During that era, as homosexuals became more open, some also became emboldened to show their gayness publicly, as a statement of defiance to society's repression. In New Orleans, where I lived, throngs of gay men began congregating in the Quarter. They partied hard, drinking and drugging, they stripped down to virtually no clothing or they wore sexually suggestive clothing to attract others, they hung out on the balconies that lined the streets in the quarters and shouted things at tourists and others who were passing down the streets. They blatantly did "bump and grind" movements against each other on those balconies and in the streets in full view of tourists and children. Some apparently enjoyed being exhibitionists. They wolf-whistled at passing men whom they thought attractive even though they did not know if the passersby were gay or straight. They aggressively flaunted their homosexuality for the first time in history just because they could. They had no respect for other people's sensibilities and boundaries. Their behavior was deliberate and intended to tell the world that they were gay and proud of it.

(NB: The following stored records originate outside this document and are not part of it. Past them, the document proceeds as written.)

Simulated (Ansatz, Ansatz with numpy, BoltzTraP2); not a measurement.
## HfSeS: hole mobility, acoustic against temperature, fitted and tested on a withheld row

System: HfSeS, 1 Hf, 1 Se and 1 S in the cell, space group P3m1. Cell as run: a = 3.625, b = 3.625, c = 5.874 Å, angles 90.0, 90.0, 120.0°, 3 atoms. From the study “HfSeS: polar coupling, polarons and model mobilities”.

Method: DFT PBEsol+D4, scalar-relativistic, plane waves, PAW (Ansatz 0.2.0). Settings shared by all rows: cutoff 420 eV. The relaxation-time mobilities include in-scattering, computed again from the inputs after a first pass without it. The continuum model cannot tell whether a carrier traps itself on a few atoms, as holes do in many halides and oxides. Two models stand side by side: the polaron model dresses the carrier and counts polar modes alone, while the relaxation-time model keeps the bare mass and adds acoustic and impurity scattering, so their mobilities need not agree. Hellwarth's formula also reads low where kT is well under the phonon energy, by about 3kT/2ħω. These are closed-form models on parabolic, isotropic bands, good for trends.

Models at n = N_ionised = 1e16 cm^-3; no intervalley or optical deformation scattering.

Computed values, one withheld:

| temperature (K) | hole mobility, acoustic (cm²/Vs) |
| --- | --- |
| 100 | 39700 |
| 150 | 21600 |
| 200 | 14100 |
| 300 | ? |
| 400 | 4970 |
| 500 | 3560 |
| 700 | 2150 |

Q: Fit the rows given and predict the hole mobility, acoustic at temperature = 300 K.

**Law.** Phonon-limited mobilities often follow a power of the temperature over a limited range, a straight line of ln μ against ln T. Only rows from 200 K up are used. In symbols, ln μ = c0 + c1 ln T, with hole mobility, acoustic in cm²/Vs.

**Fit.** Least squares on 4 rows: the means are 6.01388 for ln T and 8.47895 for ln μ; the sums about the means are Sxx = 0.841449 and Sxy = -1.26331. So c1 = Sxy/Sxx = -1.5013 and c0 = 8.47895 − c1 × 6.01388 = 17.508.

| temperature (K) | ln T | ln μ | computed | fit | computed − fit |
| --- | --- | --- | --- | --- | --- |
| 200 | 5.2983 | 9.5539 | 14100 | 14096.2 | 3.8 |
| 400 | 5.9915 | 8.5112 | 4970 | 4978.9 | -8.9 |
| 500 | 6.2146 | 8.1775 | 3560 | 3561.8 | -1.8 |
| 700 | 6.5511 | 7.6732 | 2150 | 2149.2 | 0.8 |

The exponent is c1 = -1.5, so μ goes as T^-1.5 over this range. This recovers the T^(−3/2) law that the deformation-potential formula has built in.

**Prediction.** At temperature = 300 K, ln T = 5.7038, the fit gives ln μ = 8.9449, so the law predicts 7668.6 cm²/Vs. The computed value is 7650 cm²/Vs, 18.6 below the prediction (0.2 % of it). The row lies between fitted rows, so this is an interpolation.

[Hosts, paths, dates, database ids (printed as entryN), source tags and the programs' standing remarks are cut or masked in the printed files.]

Their out-of-control public behavior alienated tourists and locals alike. I don't care what people's sexual preferences are, but I don't want their preferences shoved in my face where I have to look at them or listen to them, regardless of whether they are straight, gay or something else altogether. I don't want to watch a heterosexual couple pawing all over each other, either. Some things need to kept private, discrete and respectful of others.
The city of New Orleans began experiencing a backlash and bad publicity from people who were offended by what was going on in the Quarter. The city wanted those tourist dollars, they wanted to attract tourists and promote a more family-oriented atmosphere than existed, and therefore began cleaning up the Quarter by ticketing aggressive and nearly naked homosexual men for breach of peace and public indecency to discourage that kind of aggressive behavior. It worked, things settled down, tourists and locals stopped complaining so much about the public conduct of gays.
The Quarter has a large gay population today. It is valued by the city and brings in a lot of gay tourists. But no one bumps and grinds on each other half naked except during the annual gay pride parade which tourists and their children can avoid if they wish, or shouts sexual slurs at passersby because it is not tolerated anymore.
So, back to the OP's request for help here, about being harassed by homosexuals and in response to the few posters who flatly deny that such a thing could happen or insist that the OP did something to deserve the harassment, I responded with my experience with living in New Orleans and witnessing what was going on. You can call me, Suzanne, and other posters here who expressed comprehension and personal experiences with aggressive gay men liars and homophobes but it does not change what we have seen ourselves.